Color of Change, an online advocacy group, has asked its 400,000 members to sign an open letter to Democratic leaders, including Democratic National Committee Chairman Howard Dean, Speaker of the House Nancy Pelosi, Senate Majority Leader Harry Reid and all superdelegates.
Their petition effectively declares game over and Barack Obama is the winner:
Leaders of the Democratic Party are playing a dangerous game -- risking the credibility of the party to hand Hillary Clinton the nomination against the will of voters. Heading down this path means disenfranchising millions of voters and legitimizing a campaign strategy that has displayed a clear pattern of race baiting and divisive politics.
Join us in demanding that Democratic Party leadership and superdelegates uphold the integrity of the party and listen to the voice of voters.

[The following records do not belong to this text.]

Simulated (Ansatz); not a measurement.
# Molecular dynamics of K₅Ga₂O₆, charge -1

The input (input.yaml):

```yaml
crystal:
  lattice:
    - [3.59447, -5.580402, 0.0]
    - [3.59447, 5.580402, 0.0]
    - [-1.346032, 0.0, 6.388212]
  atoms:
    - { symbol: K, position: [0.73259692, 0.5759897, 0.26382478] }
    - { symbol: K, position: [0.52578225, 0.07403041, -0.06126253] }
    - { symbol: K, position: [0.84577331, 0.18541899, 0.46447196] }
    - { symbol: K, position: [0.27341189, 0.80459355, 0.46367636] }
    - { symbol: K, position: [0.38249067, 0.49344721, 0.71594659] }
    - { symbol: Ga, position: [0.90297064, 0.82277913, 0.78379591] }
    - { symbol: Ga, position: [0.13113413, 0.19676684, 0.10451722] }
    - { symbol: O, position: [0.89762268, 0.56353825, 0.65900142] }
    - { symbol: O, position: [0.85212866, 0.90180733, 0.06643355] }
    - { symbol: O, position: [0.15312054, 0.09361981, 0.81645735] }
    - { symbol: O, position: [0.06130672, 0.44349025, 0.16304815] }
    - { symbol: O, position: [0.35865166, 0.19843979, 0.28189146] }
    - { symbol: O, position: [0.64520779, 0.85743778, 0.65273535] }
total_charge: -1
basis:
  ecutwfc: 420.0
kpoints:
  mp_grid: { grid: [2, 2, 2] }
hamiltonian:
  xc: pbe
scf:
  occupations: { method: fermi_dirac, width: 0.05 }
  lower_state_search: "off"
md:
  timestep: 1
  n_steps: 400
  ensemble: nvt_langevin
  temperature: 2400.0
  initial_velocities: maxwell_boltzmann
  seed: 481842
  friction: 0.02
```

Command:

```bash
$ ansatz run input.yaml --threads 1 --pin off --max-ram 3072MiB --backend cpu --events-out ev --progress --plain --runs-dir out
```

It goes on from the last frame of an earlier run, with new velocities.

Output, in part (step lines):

In a nomination battle full of ironies, Obama likely would not sign the petition. During his appearance on NBC’s “Meet the Press,” Obama acknowledged that superdelegates are not required to “follow the will of voters”:
I, I think the superdelegates, by rule, can make their own decision. I think the superdelegates are going to take a look not at momentary snapshot polls, but they're going to take a look at who's run the campaign that can bring about change in America and can actually govern after the election.
I asked the good folks at Color of Change what they hoped to achieve. In an email message, their communications director, Mervyn Marcano, wrote:
We want the Democratic Party's nominee for the Presidency to be determined by the will of ordinary voters who have eagerly participated in primary contests across the country. We also want party leaders to reject the pattern of race-baiting our members have seen the Clinton campaign rely on throughout the primary contests.
OK, so how do you reconcile your position with Democratic Party rules that make it clear that superdelegates can exercise independent judgment?
Good judgment is what our members are demanding from Democratic Party leaders. They should cast their superdelegate vote in the best interest of the party; we think handing the nomination to a candidate by disenfranchising millions of voters is bad for democracy.
Well, isn’t it bad for democracy to add to the confusion, particularly for new voters who are not familiar with the nomination process?
This petition has a simple and basic demand -- when the people vote, those votes should not be overruled by party insiders. What we're hearing is that voters, and new voters in particular, will be turned off if Democratic Party elites hand the nomination to Clinton, against the will of voters.
One question I didn’t ask: How does a race-based petition campaign help Obama broaden his appeal among white working-class voters?